My friends take the piss cos I never ever ever use them in anything. I just think they're feckin stupid. I hate trying to show I think something is funny on the internet. It's one of those things that comes under the heading of insoluble problems.

Ronan, Friday, 21 September 2001 00:00 (twenty-four years ago)

No, not really. I hate the indiscriminate use of @ on club flyers, for example.

But you'd be N@halie.

suzy, Friday, 21 September 2001 00:00 (twenty-four years ago)

I am a one man acronym generating machine. Only Emma understands them. It is generally infuriating for PIMC.

Pete, Friday, 21 September 2001 00:00 (twenty-four years ago)

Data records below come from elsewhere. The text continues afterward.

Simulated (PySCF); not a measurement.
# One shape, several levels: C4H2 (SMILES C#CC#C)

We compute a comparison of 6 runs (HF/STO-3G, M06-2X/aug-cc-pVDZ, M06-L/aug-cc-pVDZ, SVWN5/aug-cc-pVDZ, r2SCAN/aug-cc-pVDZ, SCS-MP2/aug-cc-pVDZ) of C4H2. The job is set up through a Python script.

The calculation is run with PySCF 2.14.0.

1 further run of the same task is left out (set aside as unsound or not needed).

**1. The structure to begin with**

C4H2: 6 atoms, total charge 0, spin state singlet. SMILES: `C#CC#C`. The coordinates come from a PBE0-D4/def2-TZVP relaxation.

I felt like using emoticons and too many !!!!!! when I was writing my dissertation.

jel, Friday, 21 September 2001 00:00 (twenty-four years ago)

keats roXoR shelley suXoR haha :P

et usw = the future of academic style, I hope & pray

mark s, Friday, 21 September 2001 00:00 (twenty-four years ago)

Pete makes me and him sound like C3PO and R2D2.

Emma, Friday, 21 September 2001 00:00 (twenty-four years ago)

I hate the indiscriminate use of @ on club flyers, for example.

Too true! It's one thing to use @ in the context of someone's email address, but it's another thing to see it used in flyers and ads. It's just a trying-too-hard attempt to look modern.

But then again flyers and ads have a lot of problems with with cutesy spellings and the like --- I can't stand "tonite", etc...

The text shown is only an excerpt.